Sum of submatrices of bigger matrix

Question

I have a big matrix as input, and I have the size of a smaller matrix. I have to compute the sum of all possible smaller matrices which can be formed out of the bigger matrix.

Example. Input matrix size: 4 × 4

Matrix:

1 2 3 4
5 6 7 8
9 9 0 0
0 0 9 9

Input smaller matrix size: 3 × 3 (not necessarily a square)
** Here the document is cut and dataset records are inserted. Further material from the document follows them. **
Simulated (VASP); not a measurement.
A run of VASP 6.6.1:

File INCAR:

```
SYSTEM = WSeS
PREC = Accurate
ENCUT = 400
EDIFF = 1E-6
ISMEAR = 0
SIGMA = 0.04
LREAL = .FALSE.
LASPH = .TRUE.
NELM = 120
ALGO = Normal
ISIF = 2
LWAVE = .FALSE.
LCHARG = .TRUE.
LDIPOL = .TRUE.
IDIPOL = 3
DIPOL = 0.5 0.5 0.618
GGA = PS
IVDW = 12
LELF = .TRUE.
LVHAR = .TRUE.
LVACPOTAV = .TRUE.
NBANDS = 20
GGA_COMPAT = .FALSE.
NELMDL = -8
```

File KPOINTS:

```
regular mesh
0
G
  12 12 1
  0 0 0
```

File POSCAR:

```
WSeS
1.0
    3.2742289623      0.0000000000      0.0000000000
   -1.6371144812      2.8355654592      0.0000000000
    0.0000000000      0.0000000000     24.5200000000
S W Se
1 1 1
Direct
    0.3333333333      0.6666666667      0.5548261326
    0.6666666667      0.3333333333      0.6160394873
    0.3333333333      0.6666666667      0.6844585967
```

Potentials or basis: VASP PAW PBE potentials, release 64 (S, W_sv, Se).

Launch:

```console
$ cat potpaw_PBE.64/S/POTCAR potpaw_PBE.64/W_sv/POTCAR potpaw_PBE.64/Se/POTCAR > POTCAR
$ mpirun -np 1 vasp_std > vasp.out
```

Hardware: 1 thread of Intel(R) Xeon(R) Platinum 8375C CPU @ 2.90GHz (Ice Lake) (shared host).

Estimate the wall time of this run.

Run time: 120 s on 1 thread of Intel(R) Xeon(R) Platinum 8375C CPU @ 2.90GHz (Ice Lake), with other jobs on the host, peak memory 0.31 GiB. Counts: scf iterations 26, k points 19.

Smaller matrices possible:

1 2 3
5 6 7
9 9 0

5 6 7
9 9 0
0 0 9

2 3 4
6 7 8
9 0 0

6 7 8
9 0 0
0 9 9

Their sum, final output

14 18 22
29 22 15
18 18 18

I did this:

int** matrix_sum(int **M, int n, int r, int c)
{
    int **res = new int*[r];
    for(int i=0 ; i<r ; i++) {
        res[i] = new int[c];
        memset(res[i], 0, sizeof(int)*c);
    }

    for(int i=0 ; i<=n-r ; i++)
    for(int j=0 ; j<=n-c ; j++)
    for(int k=i ; k<i+r ; k++)
    for(int l=j ; l<j+c ; l++)
    res[k-i][l-j] += M[k][l];

    return res;
}

I guess this is too slow, can anyone please suggest a faster way?

Answer 1

Your current algorithm is O((m - p) * (n - q) * p * q). The worst case is when p = m / 2 and q = n / 2.

The algorithm I'm going to describe will be O(m * n + p * q), which will be O(m * n) regardless of p and q.

The algorithm consists of 2 steps.

Let the input matrix A's size be m x n and the size of the window matrix being p x q.

First, you will create a precomputed matrix B of the same size as the input matrix. Each element of the precomputed matrix B contains the sum of all the elements in the sub-matrix, whose top-left element is at coordinate (1, 1) of the original matrix, and the bottom-right element is at the same coordinate as the element that we are computing.

B[i, j] = Sum[k = 1..i, l = 1..j]( A[k, l] ) for all 1 <= i <= m, 1 <= j <= n

This can be done in O(m * n), by using this relation to compute each element in O(1):

B[i, j] = B[i - 1, j] + Sum[k = 1..j-1]( A[i, k] ) + A[j] for all 2 <= i <= m, 1 <= j <= n

B[i - 1, j], which is everything of the sub-matrix we are computing except the current row, has been computed previously. You keep a prefix sum of the current row, so that you can use it to quickly compute the sum of the current row.

This is another way to compute B[i, j] in O(1), using the property of the 2D prefix sum:

B[i, j] = B[i - 1, j] + B[i, j - 1] - B[i - 1, j - 1] + A[j] for all 1 <= i <= m, 1 <= j <= n and invalid entry = 0

Then, the second step is to compute the result matrix S whose size is p x q. If you make some observation, S[i, j] is the sum of all elements in the matrix size (m - p + 1) * (n - q + 1), whose top-left coordinate is (i, j) and bottom-right is (i + m - p + 1, j + n - q + 1).

Using the precomputed matrix B, you can compute the sum of any sub-matrix in O(1). Apply this to compute the result matrix S:

SubMatrixSum(top-left = (x1, y1), bottom-right = (x2, y2))
     = B[x2, y2] - B[x1 - 1, y2] - B[x2, y1 - 1] + B[x1 - 1, y1 - 1]

Therefore, the complexity of the second step will be O(p * q).

The final complexity is as mentioned above, O(m * n), since p <= m and q <= n.